The number of people displaced by fighting between Pakistani security forces and the Taliban reached two million yesterday as the U.N. warns the conflict is turning into the largest displacement crisis since the Rwandan genocide.
Figures released yesterday by the United Nations High Commission for Refugees (UNHCR) show that 1,454,377 internally displaced people have been registered in Pakistan’s North-West Frontier Province in the month of May alone.
This figure is in addition to another 553,916 displaced people who have registered in the province since August 2008. The vast majority of the IDPs are living outside of camps, according to the North-West Frontier Province’s Social Welfare Department.
"The dimension of this crisis is just unbelievable and the speed at which people have been fleeing is breathtaking," William Spindler of UNHCR told The Media Line from the organization’s headquarters in Geneva.

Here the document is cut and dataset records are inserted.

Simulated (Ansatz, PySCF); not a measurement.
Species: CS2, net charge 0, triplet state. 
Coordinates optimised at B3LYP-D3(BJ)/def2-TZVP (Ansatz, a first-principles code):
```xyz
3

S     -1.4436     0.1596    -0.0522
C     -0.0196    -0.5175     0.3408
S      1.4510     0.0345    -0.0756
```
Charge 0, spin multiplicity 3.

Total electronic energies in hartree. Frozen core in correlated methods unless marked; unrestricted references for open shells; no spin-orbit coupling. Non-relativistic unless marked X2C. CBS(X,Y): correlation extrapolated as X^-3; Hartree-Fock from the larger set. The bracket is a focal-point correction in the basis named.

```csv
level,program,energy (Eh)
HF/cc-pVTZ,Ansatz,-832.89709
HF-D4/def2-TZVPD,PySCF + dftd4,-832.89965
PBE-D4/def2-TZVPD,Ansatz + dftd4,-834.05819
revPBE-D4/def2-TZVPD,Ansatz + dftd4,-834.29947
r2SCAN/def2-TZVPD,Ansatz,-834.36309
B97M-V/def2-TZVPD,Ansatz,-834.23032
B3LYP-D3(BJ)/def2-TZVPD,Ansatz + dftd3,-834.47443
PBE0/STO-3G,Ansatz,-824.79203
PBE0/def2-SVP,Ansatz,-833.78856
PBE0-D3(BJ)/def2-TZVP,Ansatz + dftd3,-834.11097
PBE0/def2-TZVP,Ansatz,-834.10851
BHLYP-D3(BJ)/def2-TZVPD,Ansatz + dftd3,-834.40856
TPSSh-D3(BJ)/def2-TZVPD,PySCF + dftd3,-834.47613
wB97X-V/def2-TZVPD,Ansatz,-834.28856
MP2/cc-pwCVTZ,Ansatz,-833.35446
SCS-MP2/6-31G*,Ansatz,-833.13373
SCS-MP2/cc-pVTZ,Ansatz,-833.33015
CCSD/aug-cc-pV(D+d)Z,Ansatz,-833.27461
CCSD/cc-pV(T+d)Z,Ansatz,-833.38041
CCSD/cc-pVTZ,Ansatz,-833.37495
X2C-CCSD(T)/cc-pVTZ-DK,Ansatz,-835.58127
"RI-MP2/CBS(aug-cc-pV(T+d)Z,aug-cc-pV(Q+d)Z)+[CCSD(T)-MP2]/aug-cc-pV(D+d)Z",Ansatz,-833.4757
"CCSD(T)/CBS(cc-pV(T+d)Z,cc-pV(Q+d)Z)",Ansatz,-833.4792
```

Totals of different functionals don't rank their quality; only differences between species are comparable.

"We’re talking about 1.5 million people displaced in two weeks and over 2 million in less than a year… it’s the fastest and most massive movement of people since Rwanda."
Pakistani government officials expressed concern that the number of IDPs may rise by another 500,000 in the coming days as fighting continued.
"We are in the middle of a serious crisis: on the one hand the Taliban are spreading from one area to another, on the other hand the civilian population is getting displaced by the fighting," Iqbal Khattak, bureau chief of the Daily Times in Peshawar, Pakistan, told The Media Line.
"This province is financially very poor. Its infrastructure has been badly damaged… It was previously a front line in the war against communism and now again in the war against terrorism," Khattak said.
The vast majority of people fleeing the fighting have found temporary shelter with host families or in local schools. Local NGOs, assisted by various U.N. agencies, have been setting up sunscreens and tents, and are distributing buckets, jerry cans, kitchen sets, blankets and plastic mats.
"A large number of these internally displaced people are children," Khattak said. "The weather has not been friendly… Putting these little children in tents is like roasting a chicken in the oven."
Pakistani authorities said Tuesday that the government had enough food to provide for the refugees, but needed donations of fans and high-energy biscuits.
Both Pakistan and the U.N. are appealing to the international community for financial assistance to aid those displaced and the families hosting them.
Pakistani President Asif Ali Zardari recently secured extensive funding for the country’s war with the Taliban. Following a whirlwind tour of Libya, France, the UK and the U.S., the president returned to Pakistan yesterday with commitments for $1.9 billion in aid from the U.S. for fighting the Taliban. The UK promised £640 million over the next four years.
The office of Pakistani Prime Minister Shaukat Tarin, however, warned yesterday that beyond the military aid Pakistan, needed $600-800 million to cope with the refugee situation.
The United Nations Office for the Coordination of Humanitarian Affairs put the figure at $455 million. This is in addition to $88 million already provided or committed to the current crisis.
As humanitarian workers struggle to keep up with the size and speed of the displacement, locals say the displaced people have become increasingly critical of the international response.
"We don’t see a larger participation of the international community," Khattak said. "I don’t think we should be more concerned about the nuclear weapons of Pakistan than the people of Pakistan."
But international officials said the immediate response had been successful.
"So far the international response has been speedy and effective mainly because we have had a major operation in Pakistan for decades," Spindler added.
"But in the long term these people are without jobs, their children need to go to school and we need to ensure that the response continues.
"At the moment the eyes of the world and the media are on Pakistan. From our experience, this attention will not last long, but when the attention moves to another crises, people in Pakistan will still need support. That’s what worries us," he said.